Chinese Training for Foreign Police Raises Human Rights Concerns
In 2021, Kenya launched a program to send 400 police officers each year to China for training, despite concerns that China’s authoritarian approach to policing conflicts with Kenyan laws protecting free speech and human rights.
In recent years, China has signed policing agreements with 40 African countries to train thousands of law enforcement officers, presidential guards and other non-military security officials. Together they make up about 35% of foreign security forces receiving training by China’s Ministry of Public Security.

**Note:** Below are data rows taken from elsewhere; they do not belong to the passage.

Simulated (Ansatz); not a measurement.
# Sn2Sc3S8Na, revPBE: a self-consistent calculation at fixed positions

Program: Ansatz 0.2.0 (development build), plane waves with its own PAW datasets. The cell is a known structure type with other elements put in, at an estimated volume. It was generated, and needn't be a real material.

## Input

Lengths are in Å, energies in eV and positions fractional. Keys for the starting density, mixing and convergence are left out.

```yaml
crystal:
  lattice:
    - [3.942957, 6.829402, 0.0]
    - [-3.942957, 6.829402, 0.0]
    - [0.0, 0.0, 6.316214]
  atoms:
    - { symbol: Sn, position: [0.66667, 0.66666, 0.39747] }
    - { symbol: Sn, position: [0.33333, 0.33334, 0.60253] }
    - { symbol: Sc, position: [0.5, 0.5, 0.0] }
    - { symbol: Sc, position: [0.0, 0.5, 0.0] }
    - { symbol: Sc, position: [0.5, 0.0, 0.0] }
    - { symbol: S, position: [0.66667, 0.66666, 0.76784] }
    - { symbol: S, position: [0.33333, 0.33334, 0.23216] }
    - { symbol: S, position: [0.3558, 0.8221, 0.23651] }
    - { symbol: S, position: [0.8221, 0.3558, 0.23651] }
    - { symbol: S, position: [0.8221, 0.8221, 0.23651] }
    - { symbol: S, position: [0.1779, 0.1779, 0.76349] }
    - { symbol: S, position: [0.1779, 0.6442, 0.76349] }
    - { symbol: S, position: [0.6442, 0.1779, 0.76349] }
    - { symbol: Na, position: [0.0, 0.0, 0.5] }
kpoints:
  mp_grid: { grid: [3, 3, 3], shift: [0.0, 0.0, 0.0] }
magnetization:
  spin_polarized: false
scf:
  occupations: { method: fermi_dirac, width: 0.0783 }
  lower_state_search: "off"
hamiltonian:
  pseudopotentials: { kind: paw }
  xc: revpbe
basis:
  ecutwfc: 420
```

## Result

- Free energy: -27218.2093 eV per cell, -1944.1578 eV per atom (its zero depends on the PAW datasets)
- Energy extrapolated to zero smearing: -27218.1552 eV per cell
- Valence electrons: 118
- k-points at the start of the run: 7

The training has two goals: first, to introduce police officers to Chinese-style policing that emphasizes control of the population and, second, to create a police force that can help protect China’s businesses and infrastructure abroad.
Many of these agreements, such as training of security for Kenya’s Chinese-built Standard Gauge Railway, target projects that are part of the Belt and Road Initiative.
From banks to copper mines to restaurants, Africa is home to about 10,000 Chinese-owned businesses and another 2,000 state-owned enterprises. As China’s presence has grown across Africa, Chinese workers and businesses have become targets for violence, kidnappings and protests. Earlier this year, nine workers were killed at a newly opened Chinese gold mine in the Central African Republic.
The owners of Chinese enterprises have urged Beijing to do more to protect them, which has prompted the government to invest more in both private security companies and African policing.
The tactics China uses to cultivate law-enforcement agencies go beyond those used to build military relationships, according to analyst Paul Nantulya with the Africa Center for Strategic Studies (ACSS).
“By definition, law enforcement is much more intrusive and closely linked to internal security and domestic politics,” Nantulya wrote in a report by The National Bureau of Asian Research titled “Political Front Lines: China’s Pursuit of Influence in Africa.” “China has a particularly receptive audience among some African leaders concerned with regime survival.”
China’s emphasis in Africa has been on creating “security with Chinese characteristics” focused on maintaining stability above all else, according to Nantulya. China’s “no questions asked” approach includes little concern about how countries ultimately use the training and equipment they receive.
While much of the training happens in China, some takes place on the African continent, such as a joint Algerian-Chinese training program conducted at the Algerian Ministry of Interior and Local Authorities from 2015 to 2018.
Critics argue that China’s influence on African policing spreads its brand of authoritarianism, which condones detaining and threatening dissidents, journalists and others who challenge the government — a right that is crucial to democracy.
“Those pushing for higher standards argue that context matters,” Nantulya wrote in an analysis for the ACSS. “This is especially crucial as police, intelligence, and paramilitaries are among the most feared and corrupt institutions in Africa.”
China’s view of police power, and its willingness to look the other way at how that power is used, can encourage corruption among police, according to David Shinn, a professor at George Washington University’s Elliott School of International Affairs.
In South Africa, which has the continent’s largest Chinese population, dozens of officers with Johannesburg’s Metro Police Department have been trained by China. The country has also established more than a dozen Chinese-staffed police units and made Mandarin a required language for police trainees.
In 2019, documents revealed a contingent of South African police officers had been training in China in 2016 to serve as what the Daily Maverick described as a “death squad” targeting political dissenters. The group was also sent undercover to patrol border crossings with Zimbabwe and Mozambique.
The group was disbanded under President Cyril Ramaphosa.
“While it was disbanded by the Ramaphosa administration, the story underlined the dangers of unscrupulous officials collaborating with their Chinese counterparts to create non-statutory forces,” Nantulya wrote for the ACSS.
Beyond Africa, other nations are dropping their Chinese training. Fiji did so after determining that China’s approach was incompatible with Fiji’s democratic norms.
“Our system of democracy and justice systems are different so we will go back to those that have similar systems with us,” Prime Minister Sitiveni Rabuka said in a statement.